I have no idea how in all of the time I’ve had this blog, I never once have written about this. In all my life, this is one of those stories or moments that I don’t think I’ll ever forget. So beginning of the story, rewind to September of 2015, soon after the start of my senior year of high school, I was sitting in my car one night after youth group, trying to get myself ready to drive (for some reason it is a whole process for me) and I was just feeling super emotional so I probably looked like a dying cat or something. Out of nowhere my youth pastor knocks on my passenger window and so naturally I unlock the door (why wouldn’t I?) and that night from there was one of those nights that I don’t think I’ll ever forget. He got in and asked me that simple question that a lot of people ask, “Are you okay? You seemed a little off tonight…” but you know those people that that question isn’t just a surface question, it’s real. It was one of those things where I had no idea how dejected I’d been feeling until someone asked me about it. I’ve always had people in my life who ask how I am and really truly care about my life but my current youth pastor is one of those people that is constantly ready to jump into your struggles and reach out to you when nobody else notices that anything is wrong. So anyway that would have been probably my second week of my senior year of high school, my best friend had just left for college, and my school life was just a mess…(boy I had no idea back then). I remember as soon as he asked that question I just broke down in tears and tried my hardest not to make eye contact, knowing that it would only make crying worse. I think I gave him an “I don’t know” answer at first but eventually all of my fears and burdens that that season of my life had brought me to came out, looking back those seem so small but he still cared- one of my favorite things about people like him. And then, the climax of the story, he gave me this word…he said, “God put this word steadfast on my heart for you” and he explained that through this season of difficulty and change that I was just beginning, his prayer for me was that my relationship with Christ would remain steady.

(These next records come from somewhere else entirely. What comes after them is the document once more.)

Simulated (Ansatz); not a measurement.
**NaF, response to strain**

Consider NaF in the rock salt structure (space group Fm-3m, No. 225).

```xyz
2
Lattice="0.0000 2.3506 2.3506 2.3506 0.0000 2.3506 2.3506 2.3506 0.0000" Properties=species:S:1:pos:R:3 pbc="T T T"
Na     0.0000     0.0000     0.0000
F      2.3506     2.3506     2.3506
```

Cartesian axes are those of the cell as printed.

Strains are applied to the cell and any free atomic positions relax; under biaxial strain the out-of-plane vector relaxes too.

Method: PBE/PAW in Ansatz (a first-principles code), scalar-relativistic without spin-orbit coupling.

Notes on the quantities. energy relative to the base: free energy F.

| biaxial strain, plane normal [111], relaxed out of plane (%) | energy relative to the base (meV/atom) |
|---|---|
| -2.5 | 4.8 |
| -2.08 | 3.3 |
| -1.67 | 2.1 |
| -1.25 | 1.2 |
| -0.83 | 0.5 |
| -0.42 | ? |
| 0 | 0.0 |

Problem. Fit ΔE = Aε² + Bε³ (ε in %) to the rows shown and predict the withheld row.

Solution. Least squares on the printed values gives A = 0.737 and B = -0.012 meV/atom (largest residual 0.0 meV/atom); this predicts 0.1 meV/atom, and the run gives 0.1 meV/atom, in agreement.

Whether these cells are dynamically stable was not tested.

That night paved the way for what would be such a long, faith testing year for me spiritually, I had no idea then that God would use just a word to repeatedly bring me back to Him when life got hard. And He would do it over and over again, every time. It definitely didn’t stop in that car in September, I couldn’t stop thinking about it on my tear filled drive home, or the next day at school or for the months that would follow. Senior year turned out to be hard, really, really hard but I continuously found myself back at Jesus’ feet. There were days were that wasn’t so easy and there were days when the last thing that I felt worthy of is the steadfast love that God had for me.
Steady, steadfast, unwavering, constant, faithful, loyal, resolute, unyielding, inflexible. All of these words mean the same thing, all of them describing our God’s love for us, all of them beautiful examples of how our love for Him should be. But that one word, steadfast, I kept coming back to it. I don’t think that there was a day that went past during that time where I didn’t think about that word. It sort of became a word that my youth pastor associated with me during this year. And at first, I didn’t really understand how this word meant so much, after all my life wasn’t that much in shambles.
Eventually, that word made sense. Some really, really taxing situations came up in my life and I understood why this word was such a burden on my heart. It was real, I was being tested and this question that kept coming up was, am I going to remain steady in my faith or am I going to let the things of this world drag me down with them? I can’t really speak for what other people saw in me during that time but I know most of the time I probably looked like I was in pain, I mean there was a spiritual battle happening in my life but I really can’t imagine what my life would have looked like if that September night didn’t happen. Maybe there would’ve been another opportunity to share that word with me or maybe not. I can’t help but think how different those circumstances would have looked had steadfast not been such a big part of my life. I wish I could just vomit out the whole story and just be raw and real but I don’t think that’s how to best share this testimony.
There were days and weeks throughout the journey of my last year of high school that I couldn’t pray, I couldn’t even open my Bible because I just couldn’t bear the truth, I couldn’t bear to face God, I couldn’t understand God’s plan and that was hard. But you know what? I still don’t understand God’s plan, somedays it’s still a struggle to have that desire to open the Word or pray but I’m choosing to fight my way through the jungle that God has sent me through. And I’m trusting that God has a purpose for every trial, every struggle, every dry season, every abundant season. My prayer for anyone with a huge burden, for anyone walking through a trial is that you would rely fully on God. That you would keep your eyes set on God, let Him be your foundation, your solid rock. I’m not going to tell you that the process is easy but it is worth it, if you choose to walk through it, you will come out of it changed.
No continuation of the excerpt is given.